The Tax Appeal Tribunal (TAT or “the Tribunal”) sitting in Enugu recently delivered judgement in the case of Nigerian Breweries Plc (“the Appellant”) and Abia State Board of Internal Revenue (“the Respondent”) to the effect that gratuities are wholly tax-exempt under the Personal Income Tax (PIT) Act 2004 (as amended).
Section 3 of PIT Decree 104 of 1993 (now PIT Act, Cap. P8, Laws of the Federation of Nigeria (LFN), 2004), included gratuities as an income chargeable to Pay-As-You-Earn (PAYE) tax. However, Paragraph 18 of its Third Schedule exempts gratuity up to only N100,000 from tax, and thereby makes gratuity above N100,000 liable to PAYE tax.

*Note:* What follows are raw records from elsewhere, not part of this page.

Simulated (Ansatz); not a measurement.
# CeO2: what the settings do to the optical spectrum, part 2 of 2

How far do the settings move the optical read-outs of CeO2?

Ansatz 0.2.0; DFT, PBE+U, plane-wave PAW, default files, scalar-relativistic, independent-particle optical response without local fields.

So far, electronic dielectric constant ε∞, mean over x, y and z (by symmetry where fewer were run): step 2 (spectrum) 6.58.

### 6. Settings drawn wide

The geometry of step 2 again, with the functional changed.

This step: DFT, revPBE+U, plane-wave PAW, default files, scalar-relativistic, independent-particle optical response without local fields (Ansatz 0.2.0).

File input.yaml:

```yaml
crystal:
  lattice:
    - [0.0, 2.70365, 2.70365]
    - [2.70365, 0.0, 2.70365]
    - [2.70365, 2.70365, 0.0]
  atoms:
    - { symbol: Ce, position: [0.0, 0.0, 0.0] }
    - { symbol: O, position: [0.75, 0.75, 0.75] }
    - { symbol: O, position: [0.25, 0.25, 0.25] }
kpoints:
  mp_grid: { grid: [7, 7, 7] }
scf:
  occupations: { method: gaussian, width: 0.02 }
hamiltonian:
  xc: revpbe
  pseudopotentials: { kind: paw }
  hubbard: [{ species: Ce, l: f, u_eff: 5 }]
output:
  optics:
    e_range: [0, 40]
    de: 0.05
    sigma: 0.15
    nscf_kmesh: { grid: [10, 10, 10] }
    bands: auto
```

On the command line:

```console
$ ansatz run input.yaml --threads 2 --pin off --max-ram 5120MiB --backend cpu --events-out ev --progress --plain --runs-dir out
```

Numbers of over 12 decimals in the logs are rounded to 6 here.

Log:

Following amendments introduced by the Finance (Miscellaneous Taxation Provisions) (No. 3) Decree 1996 (“the 1996 Decree”), the term “gratuities” was deleted from the list of chargeable incomes under Section 3 of the PIT Decree. This was reflected in the PIT Act LFN 2004 and retained in the PIT Act 2011 (as amended). Nonetheless, the provision of Paragraph 18 of the Third Schedule to the PIT Act remained unchanged.
Facts of the case
Nigerian Breweries Plc (“the Appellant”)
Abia State Board of Internal Revenue (“the Respondent”)
The Respondent imposed additional PAYE tax liabilities, inclusive of interest and penalties, on the Appellant following a tax audit conducted for the 2014 and 2015 tax years. The additional PAYE tax liabilities arose because the Respondent subjected gratuities paid by the Appellant to its retired employees to tax. The Appellant objected to the Respondent’s revised assessment, after which the Respondent issued a Notice of Refusal to Amend the alleged liabilities.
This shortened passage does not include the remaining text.